A better alternative
Think of a land line’s dial tone, McSorley says. As long as it was humming, anyone familiar with the sound could—as the commercial went—reach out and touch somebody. They’d take phone service for granted, as they should have.
The same must hold true for infotech, he goes on to say. The less time the rest of the Monarch team has to think about the systems, the more they can concentrate on their own responsibilities. So leave it to McSorley and his team to do the virtual heavy lifting.
As of late last year, Monarch had $4.8 billion in net assets under management. McSorley is now looking at artificial intelligence and machine learning for the processing of what’s known as alternative data.
Some might define that data as market intelligence hiding in plain sight, yet hard to recognize by human eyes or made sense of by human mind alone. As McSorley explains, this isn’t the data one sees in Bloomberg, the Wall Street Journal and daily stock listings. It’s more about such variables as geolocation, credit card trends, social media raves and rants.
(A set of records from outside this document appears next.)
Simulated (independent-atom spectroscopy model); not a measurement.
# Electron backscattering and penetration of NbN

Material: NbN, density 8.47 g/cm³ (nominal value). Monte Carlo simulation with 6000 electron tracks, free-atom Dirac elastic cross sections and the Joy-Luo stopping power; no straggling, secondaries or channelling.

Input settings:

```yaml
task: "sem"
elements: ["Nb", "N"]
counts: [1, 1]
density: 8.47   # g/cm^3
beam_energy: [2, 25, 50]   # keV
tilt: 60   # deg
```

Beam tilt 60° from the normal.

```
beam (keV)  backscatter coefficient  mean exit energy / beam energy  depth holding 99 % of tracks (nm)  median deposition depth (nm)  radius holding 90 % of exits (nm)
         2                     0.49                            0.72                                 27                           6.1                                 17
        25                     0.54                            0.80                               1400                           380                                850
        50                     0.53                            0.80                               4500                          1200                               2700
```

Hence the value of AI and ML—the latter, an AI application based on the idea that, with a steady diet of reliable data, machines can learn for themselves. A strikingly accurate gauge of meaningful metrics can emerge from such dispassionate virtual smarts.
“AI and ML are perfect for analyzing such information,” McSorley says. “You can gain such insight from Twitter opinions of, say, complaints about an airline.”
In safe hands
IT boss of an internationally active firm entrusted to manage so much money, McSorley is as cognizant about data security as he is about moving Monarch on the business side. While he won’t go into detail about systems in place, he will say his team has rebuilt from scratch the infrastructure and moved some processes to cloud-based applications that increase efficiency while reducing expenses.
And there’s a non-technical aspect.
“It’s essential to train people at the firm on cybersecurity’s best practices,” he says. “That’s the first line of defense—educate and empower them to protect themselves at work and at home.”
Thus one’s password or user name shouldn’t be pasted to a monitor. Suspicious emails shouldn’t be opened. Err on the side of caution, McSorley advises, again using lay terms.
McSorley is quick to share credit with his talented and formidable team. He is currently transferring much of his technical responsibilities to his CTO, enabling him to focus on long term strategy.
“One of the things I always stress is concept of team,” McSorley says. “You can’t be effective without one. Technology can be taught; what’s most important is they can think critically and act professionally. Financial firms have different culture, hedge and PE funds especially. I am fortunate to work with an amazingly talented team at Monarch.”
And you might say McSorley knows a lot about culture, being a classically trained musician who graduated from State University of New York Fredonia in 1988 with credentials in math, music and computer science. He’d apply all of that knowledge in an early job as an engineer in a recording studio, a perk including being able to lay down his own tracks for free.
But technology, not music, would prevail as McSorley’s career choice, and he’d meet the future Monarch partners while employed at Quadrangle Group from 2006 to 2010, where he was CTO, then spun out on his own as consultant for another year.
“I needed a break from Wall Street,” he says, explaining that his wife had just given birth to twins. “This freed up some of my time to give her a hand.”
He’d then move into a position as CIO/CTO of the Edison Township Public Schools in New Jersey from 2011 to 2014. At one of his first meetings with the school board, he’d mention his dial-tone approach.
“They got it right away,” he says.
As they do at Monarch, with McSorley’s soft skills enabling smarts in software.